Question about the implementation of InverseAutoregressiveFlow

xiucheng · October 29, 2018, 6:33am

The current log_abs_det_jacobian of IAF directly returns log_scale in this line, shouldn’t it be sum over the data dimension, i.e., log_scale.sum(dim=1, keepdim=True)?

stefanwebb · October 31, 2018, 1:00am

Hi Xiucheng, that’s a great question! It would appear reasonable that IAF should sum out the last dimension as you suggest. However, changing the code to log_scale.sum(dim=1, keepdim=True) would result in the IAF density being miscalculated… Essentially, why log_abs_det_jacobian doesn’t sum over the final dimension is a bit of hack, required since it is typically built on top of a univariate distribution. Let me elaborate.

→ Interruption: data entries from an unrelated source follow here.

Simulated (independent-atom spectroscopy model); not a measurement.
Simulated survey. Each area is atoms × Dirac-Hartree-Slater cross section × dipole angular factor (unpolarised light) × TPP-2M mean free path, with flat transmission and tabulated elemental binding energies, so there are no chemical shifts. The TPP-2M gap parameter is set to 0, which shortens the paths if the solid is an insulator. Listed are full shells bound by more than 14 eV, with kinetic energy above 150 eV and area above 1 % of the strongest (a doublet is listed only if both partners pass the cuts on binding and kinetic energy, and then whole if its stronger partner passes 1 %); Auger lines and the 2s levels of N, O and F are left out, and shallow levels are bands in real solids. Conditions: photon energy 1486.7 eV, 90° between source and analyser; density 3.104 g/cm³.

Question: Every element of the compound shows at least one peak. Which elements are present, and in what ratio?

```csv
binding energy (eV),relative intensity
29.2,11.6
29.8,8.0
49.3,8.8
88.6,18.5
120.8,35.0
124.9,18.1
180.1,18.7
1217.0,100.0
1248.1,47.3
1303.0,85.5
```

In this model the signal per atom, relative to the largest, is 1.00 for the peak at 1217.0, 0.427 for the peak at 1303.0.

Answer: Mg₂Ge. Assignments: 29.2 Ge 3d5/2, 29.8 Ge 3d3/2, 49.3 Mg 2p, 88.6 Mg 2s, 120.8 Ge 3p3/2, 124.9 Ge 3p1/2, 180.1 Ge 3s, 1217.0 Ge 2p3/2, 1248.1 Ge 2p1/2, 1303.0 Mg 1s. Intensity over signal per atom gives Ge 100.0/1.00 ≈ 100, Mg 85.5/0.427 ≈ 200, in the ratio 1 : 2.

You first create the base distribution with, e.g.,

base_dist = dist.Normal(torch.zeros(10), torch.ones(10)).

Then the IAF distribution is created with

iaf = dist.InverseAutoregressiveFlow(AutoRegressiveNN(10, [40])) iaf_dist = dist.TransformedDistribution(base_dist, [iaf])

Let’s examine how the density is calculated. Going to the PyTorch code for TransformDistribution, the normalizing flow equation is calculated as,

x = transform.inv(y) log_prob = log_prob - _sum_rightmost(transform.log_abs_det_jacobian(x, y), event_dim - transform.event_dim)
etc…
log_prob = log_prob + _sum_rightmost(self.base_dist.log_prob(y), event_dim - len(self.base_dist.event_shape))

In our example, transform.log_abs_det_jacobian(x, y) ~ [10] and self.base_dist.log_prob(y) ~ [10], so log_prob returns a vector where each element is log(p(x_i)) - log(sigma_i), and summing the elements of this vector gives the correct density for IAF (see Eq (11) of the IAF paper).

If we were to change the code then, we would have transform.log_abs_det_jacobian(x, y) ~ [], and log_prob would return a vector where each element is log(p(x_i)) - sum_i(log(sigma_i)). Summing this gives the wrong result (you can verify the difference numerically)!

The problem here really is that IAF should be taking a multivariate base distribution such as a multivariate normal with diagonal covariance. This requires putting a Pyro wrapper on LowRankMultivariateNormal, rewriting how IAF is used in the DMM tutorial example, and so on, but I think it’s a good idea. So I’m going to put together a proposal for this improvement and submit a pull request in the next few days

xiucheng · October 31, 2018, 3:04am

Hi @stefanwebb Thanks for your detailed explanation. It does answer my question. It seems that in the current implementation as long as the base distribution is univariate distribution, the calculated result would be correct.

By the way, I post this question on the PyTorch forum but got no reply, can you help check that?

stefanwebb · October 31, 2018, 3:16pm

Sure, see my post on the other forum!